This post is a learning notes of numerical analysis.

Convergence

Key Question

For a sequence $(x_n)$ generated by an iterative algorithm, generally, we have two questions.

  1. Does the sequence converge to $\lim_{n\to \infty} x_n = x$?
  2. How fast?

For the first problem, we already have enough mathematical tools to deal with it. Here we just define the error $e_n$

\[e_n = x - x_n\]

For the second problem, we have two methods to describe the speed, rate and order.

Convergence Rate

For a sequence $(x_n)$, we say $x_n \to x$ at rate $O(\beta_n)$ if there exists $\beta_n \to 0$ and constant $\lambda \ge 0$ such that

\[|e_n| = |x - x_n| \le \lambda \beta_n\]

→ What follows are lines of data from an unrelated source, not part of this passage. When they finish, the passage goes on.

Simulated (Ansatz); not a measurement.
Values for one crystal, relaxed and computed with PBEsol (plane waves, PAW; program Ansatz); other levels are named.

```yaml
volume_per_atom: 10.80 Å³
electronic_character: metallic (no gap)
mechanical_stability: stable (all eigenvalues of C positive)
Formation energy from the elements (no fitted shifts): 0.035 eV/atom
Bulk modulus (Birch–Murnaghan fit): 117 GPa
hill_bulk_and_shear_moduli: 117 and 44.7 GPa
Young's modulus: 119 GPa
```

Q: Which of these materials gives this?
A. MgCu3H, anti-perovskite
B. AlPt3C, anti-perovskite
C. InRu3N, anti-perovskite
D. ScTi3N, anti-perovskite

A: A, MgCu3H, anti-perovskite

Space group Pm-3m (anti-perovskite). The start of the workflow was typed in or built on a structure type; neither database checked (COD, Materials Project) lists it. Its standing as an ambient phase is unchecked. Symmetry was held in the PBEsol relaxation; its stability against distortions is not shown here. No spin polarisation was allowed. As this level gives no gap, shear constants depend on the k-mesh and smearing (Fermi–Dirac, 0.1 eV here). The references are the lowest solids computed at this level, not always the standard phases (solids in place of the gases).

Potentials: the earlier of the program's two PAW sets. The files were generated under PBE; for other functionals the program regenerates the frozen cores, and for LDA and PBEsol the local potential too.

for all sufficiently large $n$.

Generally, $\beta_n$ is a standard sequence such as $n^2$, $n$, $\log(n)$, $e^n$, etc.

Order of Convergence

For a sequence $(x_n)$, if there exists positive numbers $\alpha$ and $\lambda$ such that

\[\lim_{n\to \infty} \frac{|e_{n+1}|}{|e_n|^{\alpha}} = \lambda\]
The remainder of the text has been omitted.